Rebuffing the United States and Britain, the World Court ruled Friday that it has the authority to settle a dispute deadlocking a trial of two Libyans suspected of blowing up a jet over Lockerbie, Scotland, in 1988.
The ruling did not address the crucial question of where a trial could be held, but it paves the way for the court to eventually make that decision. Libya, the United States and Britain have been fighting over the issue for years.
But because the World Court, the United Nations’ highest judicial body, often takes years to reach decisions, Friday’s ruling further delays a possible trial--if there ever is one.
Some relatives of the 270 people killed in the bombing of Pan Am Flight 103 were angered by the ruling, calling it a victory for Libya; others saw it as the only way out of the legal logjam that has frustrated them for nearly a decade.
“I think it’s a disaster. I think it struck a blow against justice,” said Stephanie Bernstein of Bethesda, Md., whose husband, Michael, was among those killed.
Libyan leader Moammar “Kadafi for 10 years now has been able to drag this out, been able to hire all kinds of high-powered legal help,” she said. “He has done everything in his power to avoid what should be done, which is to turn over the two suspects.”
Libya had asked the court to lift U.N. Security Council sanctions imposed to force it to extradite the suspects to the United States or Britain.
Libya has so far refused to turn over the men, and the U.S. and Britain argued that the World Court has no jurisdiction to hear Libya’s case.

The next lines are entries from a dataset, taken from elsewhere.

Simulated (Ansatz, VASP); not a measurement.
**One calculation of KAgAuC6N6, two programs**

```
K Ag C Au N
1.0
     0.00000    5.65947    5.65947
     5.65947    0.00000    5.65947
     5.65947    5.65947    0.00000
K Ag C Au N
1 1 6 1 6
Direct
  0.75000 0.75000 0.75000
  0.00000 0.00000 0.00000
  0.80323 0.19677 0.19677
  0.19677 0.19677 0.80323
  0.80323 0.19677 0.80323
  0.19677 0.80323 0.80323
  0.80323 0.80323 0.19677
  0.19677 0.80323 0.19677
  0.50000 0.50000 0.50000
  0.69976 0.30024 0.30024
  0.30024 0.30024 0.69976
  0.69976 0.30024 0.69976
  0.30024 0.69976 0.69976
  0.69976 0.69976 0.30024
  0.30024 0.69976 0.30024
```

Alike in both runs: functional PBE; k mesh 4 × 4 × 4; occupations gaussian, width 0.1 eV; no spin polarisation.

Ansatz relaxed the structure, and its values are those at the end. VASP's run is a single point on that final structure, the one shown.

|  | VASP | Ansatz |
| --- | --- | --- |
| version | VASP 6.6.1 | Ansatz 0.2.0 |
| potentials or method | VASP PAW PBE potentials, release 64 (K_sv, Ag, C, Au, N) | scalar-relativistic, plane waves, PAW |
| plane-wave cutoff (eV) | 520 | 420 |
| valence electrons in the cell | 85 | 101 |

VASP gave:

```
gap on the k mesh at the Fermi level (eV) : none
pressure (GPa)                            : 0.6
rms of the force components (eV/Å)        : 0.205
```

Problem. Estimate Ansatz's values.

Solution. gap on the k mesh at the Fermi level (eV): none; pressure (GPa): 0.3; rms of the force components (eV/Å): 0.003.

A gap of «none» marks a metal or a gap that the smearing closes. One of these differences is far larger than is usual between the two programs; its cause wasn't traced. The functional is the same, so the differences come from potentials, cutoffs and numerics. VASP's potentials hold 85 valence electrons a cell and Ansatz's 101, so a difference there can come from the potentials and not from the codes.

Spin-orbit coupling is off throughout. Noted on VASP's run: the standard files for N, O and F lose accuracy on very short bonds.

But the judges voted 13 to 2--with the American and British justices opposed--that they do have the authority to step in.
The court, formally known as the International Court of Justice, will now focus on whether to lift the sanctions. If they are lifted, that could allow Libya to try the men at home, or at least turn them over for trial to a neutral country.
Libya hailed Friday’s ruling.
It proves that “the unjust and inhuman sanctions imposed on the Libyan Arab people are invalid and null, and exposes the fabrications about international legitimacy of . . . America and Britain,” the Libyan Foreign Ministry said.
Libya claims that a 1971 civil aviation convention gives it the right to try the suspects, and it contends that they would not get a fair trial in a U.S. or Scottish court. Libya’s government also maintains that the men are innocent of charges that they planted the suitcase bomb that shredded U.S.-bound Flight 103.